On hearing how much I was enjoying San Diego, someone on Facebook joked that it was a "cultural desert." Guess this must have been someone who has never been to Balboa Park, our destination for today.
In the morning, after breakfast, Lynn set out to examine the possibilities for a day in the park, with the help of her two canine assistants.
(It's easy to see in what high esteem the furry people here are held.)
After some disagreements with "Matilda," the GPS voice in Lynn's car, we got to Balboa park and were presented with such a plethora of cultural diversities that they didn't all fit on the map I was trying to decipher. I don't know how many museums there are in the park, but everything from the tiny camera club museum to the large natural history museum, and just about everything in between, including the zoo, which I recognized from my trip here with Peggy in 2000.
There were any number of street entertainers.
The froufrou on the buildings was definitely over the top.

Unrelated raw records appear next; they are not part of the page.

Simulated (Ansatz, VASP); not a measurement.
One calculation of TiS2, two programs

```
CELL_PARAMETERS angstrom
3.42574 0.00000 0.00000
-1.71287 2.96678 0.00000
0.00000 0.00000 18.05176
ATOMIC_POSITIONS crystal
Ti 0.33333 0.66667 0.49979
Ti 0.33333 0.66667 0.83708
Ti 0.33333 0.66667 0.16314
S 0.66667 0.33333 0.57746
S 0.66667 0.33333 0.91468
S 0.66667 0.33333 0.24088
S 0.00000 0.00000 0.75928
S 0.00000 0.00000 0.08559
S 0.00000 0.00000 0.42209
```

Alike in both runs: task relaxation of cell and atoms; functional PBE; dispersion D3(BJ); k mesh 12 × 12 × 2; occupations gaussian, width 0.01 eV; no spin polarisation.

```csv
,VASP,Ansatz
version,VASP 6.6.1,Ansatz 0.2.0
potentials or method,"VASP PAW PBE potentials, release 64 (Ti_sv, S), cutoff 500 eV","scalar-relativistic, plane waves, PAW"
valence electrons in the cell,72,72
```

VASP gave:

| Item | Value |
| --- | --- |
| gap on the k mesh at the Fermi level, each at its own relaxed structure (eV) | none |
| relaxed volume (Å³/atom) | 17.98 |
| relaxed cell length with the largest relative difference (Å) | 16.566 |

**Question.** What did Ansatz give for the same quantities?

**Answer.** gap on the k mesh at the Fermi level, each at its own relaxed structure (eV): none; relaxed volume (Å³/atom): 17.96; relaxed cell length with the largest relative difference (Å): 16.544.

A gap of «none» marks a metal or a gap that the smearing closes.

We were looking through the many museums for the Museum of Photographic Arts, which we eventually found sandwiched in the same building as the Museum of San Diego History, across from the Museum of Natural History and the Museum of Science.
It was a fabulous museum, tracing the history of photography. I was struck over and over again the power of photographs to capture an emotion that you can't capture in quite the same way with a painting. A photo captures that one split second in time when the subject may have been caught off guard and when the real essence of that person leaps off the print.
I was sorry photos weren't allowed, but certainly understand why they weren't, though there were many photos I wished I could copy just to be able to show what I meant.
A photo of Groucho Marx, for example. Totally candid and I almost didn't recognize him. Or a picture of a woman in a camp in Tanzania in the early 1900s, holding her baby. The picture on her face showed the total depression she was feeling and I found myself wondering what ever became of her. There was a picture of two very posh ladies draped in furs, wearing tiaras, alighting from a limo, with what had to have been an onlooker, the expression of disgust on his face evident.
And there was a sad quartet of photos of Marilyn Monroe, 3 taken for a Life magazine spread at the start of her career and a candid taken a short time before death, the ravages of fame so clear on her face.
I was very sorry to have to pass up a photo of a snowflake, taken very early in the history of photography, by a man who snapped individual snowflakes on black velvet...and had to take the pictures within 15 seconds before the flakes melted, to prove that no two snowflakes are alike.
I'm not sure what our own little quartet of pictures taken in a photo booth in the gift shop says about us, but we had to step into the booth and give it a try. (I suspect it says that we were having a good time!)
We finally left Balboa Park without having visited the Art Institute or the Air and Space Museum, or Museum of Man or the Timken Museum of art, or the Japanese Museum, or the Centro Cultural de la Raza, or the botanical garden or any one of a host of other museums just in Balboa Park alone. We didn't see the Youth Symphony Conservatory, Junior Theatre, Civic Youth Ballet, or Civic Dance Arts.
Definitely not a cultural wasteland!
We came home to feed and walk the dogs and then off to Old Town for dinner. Fortunately we had reservations at Cafe Coyote, one of the best Mexican restaurants in town, because the line to get in was very long.
But we were showed to our seat immediately and we contemplated our dinner choices over a nice big Cadillac Marguerita.
Dinner was fabulous, but too big, and we both brought home doggie bags.
We came home and collapsed in front of the TV. The last thing I remember was starting to watch The Medium and waking up at 9:30 to a completely dark house, with Lynn and the dogs already in bed.
It's been a full, but such a fun day. Sad to realize that I will be writing my next entry from home, as I leave in about 24 hours to fly back to Sacramento.